This is perhaps more than a little anti-climactic now, since it says so in more than one place on this blog, but . . . I’ve decided to go to Hebrew College, the transdenominational rabbinical school in Boston (or, more accurately, Newton Centre).
It was in some ways a very simple choice. When I visited the first time in November, there was a moment — that scared me, that I didn’t talk about with anyone at the time — when I just knew: This is right. This is where I want to be. I didn’t want to say it aloud because I knew I wasn’t going to make a decision based just on a feeling. I was also not ready to put that intention out into the universe.
Besides, one of the most important things I took away from my tour of rabbinical schools is how great all of them are. It was amazing to see how each institution is so seriously engaged in thinking about how best to train rabbis to serve the Jewish people. I loved meeting the deans of admissions, faculty, and students at each school: They are all amazing people. I honestly believe I would have been happy at any of the four I applied to. In addition to other factors, it came down to which I thought would be the best fit. (More about that below.)

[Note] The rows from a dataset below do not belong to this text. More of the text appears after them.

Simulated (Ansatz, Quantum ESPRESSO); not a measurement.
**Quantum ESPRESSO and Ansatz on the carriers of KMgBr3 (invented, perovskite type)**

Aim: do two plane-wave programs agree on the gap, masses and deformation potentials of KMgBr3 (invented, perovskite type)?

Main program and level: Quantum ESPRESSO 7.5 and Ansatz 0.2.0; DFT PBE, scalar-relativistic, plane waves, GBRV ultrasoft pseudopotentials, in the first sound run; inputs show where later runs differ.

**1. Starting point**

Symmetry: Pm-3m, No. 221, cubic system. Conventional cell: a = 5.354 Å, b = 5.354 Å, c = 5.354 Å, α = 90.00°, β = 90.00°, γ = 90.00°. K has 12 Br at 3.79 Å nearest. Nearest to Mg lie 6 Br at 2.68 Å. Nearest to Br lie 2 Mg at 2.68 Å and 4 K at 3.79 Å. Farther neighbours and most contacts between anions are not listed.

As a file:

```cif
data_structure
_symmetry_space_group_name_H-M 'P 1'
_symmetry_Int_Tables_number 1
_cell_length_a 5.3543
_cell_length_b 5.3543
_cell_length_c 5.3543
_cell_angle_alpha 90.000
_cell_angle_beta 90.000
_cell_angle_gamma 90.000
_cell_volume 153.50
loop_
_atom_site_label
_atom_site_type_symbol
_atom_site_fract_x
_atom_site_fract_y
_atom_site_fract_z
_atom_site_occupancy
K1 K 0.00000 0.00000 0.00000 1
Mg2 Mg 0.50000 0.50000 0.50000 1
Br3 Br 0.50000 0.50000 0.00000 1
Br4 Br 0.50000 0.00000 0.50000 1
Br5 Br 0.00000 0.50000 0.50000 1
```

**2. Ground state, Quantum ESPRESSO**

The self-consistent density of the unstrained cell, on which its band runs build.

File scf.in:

The decision was also simple in another, more surprising, way. In mid-March, after I’d received my acceptances, I narrowed the choice down to two schools in two cities: Hebrew College, and Reconstructionist Rabbinical School (RRC) in Philadelphia. I’d gotten the idea that my husband was leaning more towards the latter, and since I really wanted the decision to be transparent and mutually agreed upon and beneficial, I began to prepare for a lengthy conversation. I taped a piece of butcher paper on the door into the living room; it was divided into two sections, one for each city. We began to write down the pros and cons of each city and school. (Some of the more amusing cons were “Pats fans” and then “Eagles and Phillies fans.” In retrospect, we clearly should have added “Bruins fans” to that list.)
Shortly afterwards, I was looking at the paper and my husband came up to me and said, “Do we need to do this? I want to go to Boston.” And that was that.
On my conviction that Hebrew College is the best fit for me: During my interview, both Rabbi Art Green (a professor and one of the founders) and Rabbi Sharon Cohen Anisfeld (the dean) helped me to clarify my thinking on the issue. As Rabbi Green noted, the emphasis at RRC is on history, as reflected in its curriculum; Reconstructionism views Judaism as an evolving religious civilization, so each year is spent immersed in an historical period (biblical, rabbinic, medieval, modern and contemporary). Rabbi Green knows from what he speaks: He was the dean of RRC for six years.
At Hebrew College, the emphasis is on text, as reflected in its curriculum, in which each year is spent immersed in a book of Torah. Let’s face it: I was a Classics major for a reason. I spent my undergraduate years learning Latin and Greek — and then reading texts in the original. (There was a little culture and history thrown in, but not much.) And then I went on to learn German and Russian for the same reason. More than most things, I love reading and translating text. Grammar, syntax, vocabulary, sentence structure, nuances of meaning — they all thrill me. Simply put, I am a text dork.
But “best fit” also means something else to me. As I realized in my Hebrew College interview, RRC would have been, in some ways, the “safer” choice. The school, its students, and its alums are know for their political engagement (among other things). In that sense, I would fit right in. In contrast, Hebrew College, as a transdenominational school, doesn’t have the same political homogeneity. I anticipate that I will find it quite challenging at times to go to school with people who have different opinions than I do in this area. For one, I don’t have much experience; I tend to surround myself with like-minded people (as do most of us). Relatedly, I don’t have much patience with non-progressives/radicals.
The other aspect of a Hebrew College education that I expect to find challenging is its required beit midrash hours. Beit midrash literally means “house of study” and refers to the places of Torah study that the early rabbis used. In rabbinical schools, the beit midrash is a library that encourages talking, because studying there is done b’chevrutah (with a partner). Part of a transdenominational education is learning from others who may have different (in this case religious) viewpoints. But in general, the school values partnered learning, which means I’ll be required to spend several hours each week studying with someone else. As an introvert who prefers to work alone rather than in a group, I’ll thus have to work hard to make sure I am getting enough recharging time.
I’ve framed these last two factors in a negative way; indeed, it’s the challenge of them that appeals to me. I need to push myself out of my comfort zone. Doing so, I will be a better rabbinical student, and a thus a better rabbi.
Finally — and I can’t emphasize enough how awesome this was — my interview at Hebrew College ended with the room singing a niggun (wordless melody). What’s not to love?